Thursday, June 16, 2016

A director reflects on his career

Brian De Palma takes us on a guided tour of his work.

I once met Brian De Palma at the Toronto International Film Festival. Amazingly, De Palma hadn't attended the festival to hawk new wares. He was sitting in the back of an auditorium in a multiplex the festival then used for press and industry screenings. Had I missed something in the program? Did De Palma have a new movie? No, De Palma told me. He'd come to Toronto to catch a few films. A director watching movies at a festival in which he did not have a film to promote? Yes, it's a rarity, but, then, so is DePalma.

De Palma, the simply titled new documentary by Jake Paltrow and Noah Baumbach, takes a straightforward approach to the director's life and work, leaving most of the analysis to De Palma himself.

De Palma discusses his career, and we see clips from his filmography, all annotated by the director, who acknowledges his debt to Alfred Hitchcock, hardly a secret to anyone familiar with his work.

De Palma saw Vertigo when he was a kid, and never looked back. He sees himself as the only true heir to Hitchcock, and it's clear that he understands the master's work and knows how to amplify and twist it to create his own cinematic vocabulary.

Box office results also play a role in De Palma's discussion, no small matter when it comes to determining how a director's career will progress. De Palma's identifiable style isn't enough to ensure that he'll latch onto big studio projects -- which he says he no longer wants.

De Palma does, of course, talk about those big-ticket movies (Scarface, The Untouchables and Mission Impossible), as well as the smaller, European-based movies that he currently favors, 2013's critically derided Passion.

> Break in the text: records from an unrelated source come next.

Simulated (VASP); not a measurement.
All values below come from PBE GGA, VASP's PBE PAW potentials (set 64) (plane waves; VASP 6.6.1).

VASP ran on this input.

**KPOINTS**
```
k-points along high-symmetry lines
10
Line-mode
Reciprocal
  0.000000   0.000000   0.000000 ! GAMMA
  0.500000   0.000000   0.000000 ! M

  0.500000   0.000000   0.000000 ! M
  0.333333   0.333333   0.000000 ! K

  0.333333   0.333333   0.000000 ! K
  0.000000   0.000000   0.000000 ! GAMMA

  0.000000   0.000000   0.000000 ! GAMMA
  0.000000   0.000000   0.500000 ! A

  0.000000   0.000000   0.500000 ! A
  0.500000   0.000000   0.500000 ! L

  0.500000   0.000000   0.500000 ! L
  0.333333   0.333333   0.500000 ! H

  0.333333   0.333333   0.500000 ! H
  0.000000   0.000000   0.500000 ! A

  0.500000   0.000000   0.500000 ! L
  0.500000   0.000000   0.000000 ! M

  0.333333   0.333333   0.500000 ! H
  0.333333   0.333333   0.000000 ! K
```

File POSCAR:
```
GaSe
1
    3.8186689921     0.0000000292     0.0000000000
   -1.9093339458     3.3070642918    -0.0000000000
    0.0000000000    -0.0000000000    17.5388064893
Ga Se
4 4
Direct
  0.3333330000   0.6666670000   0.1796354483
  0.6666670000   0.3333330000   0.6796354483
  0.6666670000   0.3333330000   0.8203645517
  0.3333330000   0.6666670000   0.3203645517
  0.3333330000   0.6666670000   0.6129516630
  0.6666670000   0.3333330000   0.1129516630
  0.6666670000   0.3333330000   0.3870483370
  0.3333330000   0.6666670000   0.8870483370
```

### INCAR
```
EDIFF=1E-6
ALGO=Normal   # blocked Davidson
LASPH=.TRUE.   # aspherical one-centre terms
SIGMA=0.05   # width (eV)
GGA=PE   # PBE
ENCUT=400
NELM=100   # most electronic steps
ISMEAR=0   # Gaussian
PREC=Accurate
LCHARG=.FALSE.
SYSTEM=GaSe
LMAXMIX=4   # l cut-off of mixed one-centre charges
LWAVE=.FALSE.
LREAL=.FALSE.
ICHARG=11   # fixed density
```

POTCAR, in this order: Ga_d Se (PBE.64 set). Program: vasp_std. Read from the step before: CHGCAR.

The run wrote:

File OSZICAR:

I was heartened to hear De Palma say that he didn't think he could make a better movie than Carlito's Way, a film starring Al Pacino. I'd call it one of De Palma's best.

Self-protection isn't the point here: De Palma can be critical of himself, and, of at least one actor. At one point, he talks about Obsession (1976), and what a pain in the butt Cliff Robertson was.

De Palma, by the way, was the first director to use Robert De Niro in a feature, 1968's Greetings.

For a man whose movies can be steeped in eroticism and violence -- and some would say misogyny -- De Palma sometimes seems more like a nerdy cinema buff than a cunning auteur. When talking about things that either surprised him or threw him off his game, he tends to use an exclamation that sounds like it's coming from a Boy Scout.

"Holy mackerel" is one of his favorites.

A documentary such as De Palma can serve as an occasion for a critic to ruminate about a director's body of work. No need. Paltrow and Baumbach's movie does that for us, offering valuable insights into both the art and business of film and illuminating the mixture of choice and chance that makes a career.